Joseph Stanley-Brown Papers

 Collection
Identifier: MSS41186

Scope and Content Note

The papers of Joseph Stanley-Brown (1858-1941) span the period 1730-1941, with the bulk of the material concentrated in 1890-1899. The collection consists largely of notes, correspondence, reports, briefs, and newspaper articles relating to Alaskan fur sealing and to Stanley-Brown’s service in the Pribilof Islands as a federal treasury agent and as superintendent of sealing operations for a commercial company. Many notes and documents and much correspondence relate to Stanley-Brown’s family and his genealogical interests. The collection is organized into five series: Family Papers, Agency Files, Arbitral Files, Superintendency Files, and Miscellany.

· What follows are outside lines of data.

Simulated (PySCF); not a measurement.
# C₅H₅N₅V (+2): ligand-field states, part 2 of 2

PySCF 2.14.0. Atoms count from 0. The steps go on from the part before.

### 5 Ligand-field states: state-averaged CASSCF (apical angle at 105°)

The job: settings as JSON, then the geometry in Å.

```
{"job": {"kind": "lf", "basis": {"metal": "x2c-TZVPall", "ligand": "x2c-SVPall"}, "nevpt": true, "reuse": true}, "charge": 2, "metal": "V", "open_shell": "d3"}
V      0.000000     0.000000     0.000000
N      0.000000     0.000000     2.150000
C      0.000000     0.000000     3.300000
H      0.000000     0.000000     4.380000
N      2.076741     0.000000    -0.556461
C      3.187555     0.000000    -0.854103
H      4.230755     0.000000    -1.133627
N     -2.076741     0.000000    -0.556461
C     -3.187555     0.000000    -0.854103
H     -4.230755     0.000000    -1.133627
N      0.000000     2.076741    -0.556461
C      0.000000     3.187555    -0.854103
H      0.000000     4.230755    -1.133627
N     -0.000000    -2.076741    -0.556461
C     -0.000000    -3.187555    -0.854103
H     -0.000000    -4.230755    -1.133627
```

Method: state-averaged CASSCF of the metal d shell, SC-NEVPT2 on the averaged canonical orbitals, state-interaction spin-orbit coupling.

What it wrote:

When tradesman Nathaniel Stanley fled indebtedness in London, arriving in Baltimore in 1819, he adopted the name Joseph Brown. His grandson Joseph Stanley Brown, was an avid genealogist and changed his own surname to Stanley-Brown after discovering the circumstances of his family’s emigration from England. Though Stanley-Brown suspended his genealogical activities as he entered his career, he resumed those activities in the 1920s as he neared retirement. The Family Papers in this collection include Stanley-Brown’s correspondence with relatives and friends, including explorer and journalist George Kennan (1845-1924), and with officials and a professional genealogist in England, annotated engravings of churches in London, documents and copies of documents substantiating Stanley-Brown’s eighteenth-century ancestry, and a Bible printed in 1823 in which have been entered items of the Brown’s family’s history.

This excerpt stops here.